(a sermon for December 13, 2020, the 3rd Sunday of Advent; third in a series, based on Luke 1:39-56)
Every year as we come to this part of the Christmas story, it strikes me that although Mary is almost certainly the most celebrated and venerated woman in all of human history, the truth is that biblically, historically and otherwise, we really don’t know all that much about her.
To begin with, we know next to nothing of Mary’s genealogy: even though we’re told that Jesus comes from the house and family of King David, it’s Joseph’s family line that’s recorded in Matthew’s gospel, not Mary’s; and in fact, Mary is only mentioned there as the wife of Joseph and the one “of whom Jesus was born,” (Matthew 1:16). There is a reference in John to Mary having a sister (19:25), and then in our reading today we learn of Mary’s cousin Elizabeth, the wife of Zechariah and the mother of John the Baptist; but that’s about it. Basically, most of what we know about Mary’s background comes from ancient sources and our understanding of the culture of the time.
We are pretty sure, for instance, that at the time of Jesus’ birth, Mary was probably no older than fourteen or fifteen years old: no longer a child, but barely a woman and certainly not a woman of any kind of social standing or power. And we know that she lived in Nazareth, a small and secluded village in southern Galilee of no more than 2,000 people; which made it not only an insignificant town in the eyes of the Roman government, but also a place off the beaten track even from the point of view of the Jews. Nazareth was just another country town full of people struggling to find some meaning in the midst of it all; and in the midst of it all, Mary was simply another daughter of the town, albeit one engaged to be married to Joseph, a local carpenter. And by the way, at that time, engagement was actually fairly common for a girl Mary’s age; and so, up until this point in her life, Mary’s thoughts would well have been filled with hopes and dreams for her future; she would no doubt have been feeling this intermingling of joy, excitement and fear, all of it in anticipation of what her life was going to be with this man who would soon be her new husband.

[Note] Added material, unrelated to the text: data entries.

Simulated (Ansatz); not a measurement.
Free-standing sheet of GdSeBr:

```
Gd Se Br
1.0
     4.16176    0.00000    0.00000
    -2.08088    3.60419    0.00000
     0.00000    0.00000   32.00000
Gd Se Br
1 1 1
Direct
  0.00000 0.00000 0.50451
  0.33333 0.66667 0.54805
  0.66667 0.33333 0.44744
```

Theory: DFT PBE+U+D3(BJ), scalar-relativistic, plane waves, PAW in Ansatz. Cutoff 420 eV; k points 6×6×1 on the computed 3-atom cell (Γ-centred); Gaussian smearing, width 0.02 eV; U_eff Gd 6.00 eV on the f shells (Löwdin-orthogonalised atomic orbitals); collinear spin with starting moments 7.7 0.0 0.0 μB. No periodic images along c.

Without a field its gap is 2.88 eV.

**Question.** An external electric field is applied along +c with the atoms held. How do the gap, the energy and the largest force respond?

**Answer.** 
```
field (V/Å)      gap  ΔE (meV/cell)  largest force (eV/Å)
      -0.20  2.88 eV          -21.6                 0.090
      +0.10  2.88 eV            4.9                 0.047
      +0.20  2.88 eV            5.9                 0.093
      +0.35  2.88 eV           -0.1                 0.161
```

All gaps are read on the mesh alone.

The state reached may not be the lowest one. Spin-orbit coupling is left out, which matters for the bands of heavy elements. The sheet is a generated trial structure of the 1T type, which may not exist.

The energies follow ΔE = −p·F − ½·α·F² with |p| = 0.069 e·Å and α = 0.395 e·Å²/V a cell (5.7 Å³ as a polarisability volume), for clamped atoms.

But now, of course, everything was different; everything had changed the moment the angel Gabriel had come to Mary with the most incredible announcement: that not only had she found favor with God, but that she – Mary, of all people (!) – would bear in her womb a child, a child conceived of the Holy Spirit, a child who would be no less than the Messiah, the Christ, the son of God, come to establish God’s kingdom on earth. And though in that singular moment her mind was most certainly racing and her heart reeling at this “annunciation,” Mary had said yes: if this was according to God’s word, she’d said to the angel, then she’d willingly be a handmaiden unto the Lord.
Still, as the days passed and the new reality of her life to come began to settle in for her, Mary surely must have pondered plenty of reasons to be filled with fear at the prospect of this child growing within her. We don’t need to know the history of those days for us to safely assume that were going to be questions coming from family and friends; that there would certainly be scandalous gossip spread amongst neighbors and townsfolk about “that girl;” and then there was the matter of her fiancée: Mary had no idea at all of how this “holy birth” might affect her relationship with Joseph. Needless to say, this was not how Mary had imagined her life unfolding; this was nothing like how it was supposed to be. Angels and babies and the Holy Spirit – to say nothing of the favor of God (!) – all of this notwithstanding, it was… a disruption of Mary’s life and living. Everything was changing forever; and though scripture does not allude to this at all, one has to imagine that down deep in Mary’s heart, there had to be this tiny aching that in a very real way, life had she’d always known it had come to an end.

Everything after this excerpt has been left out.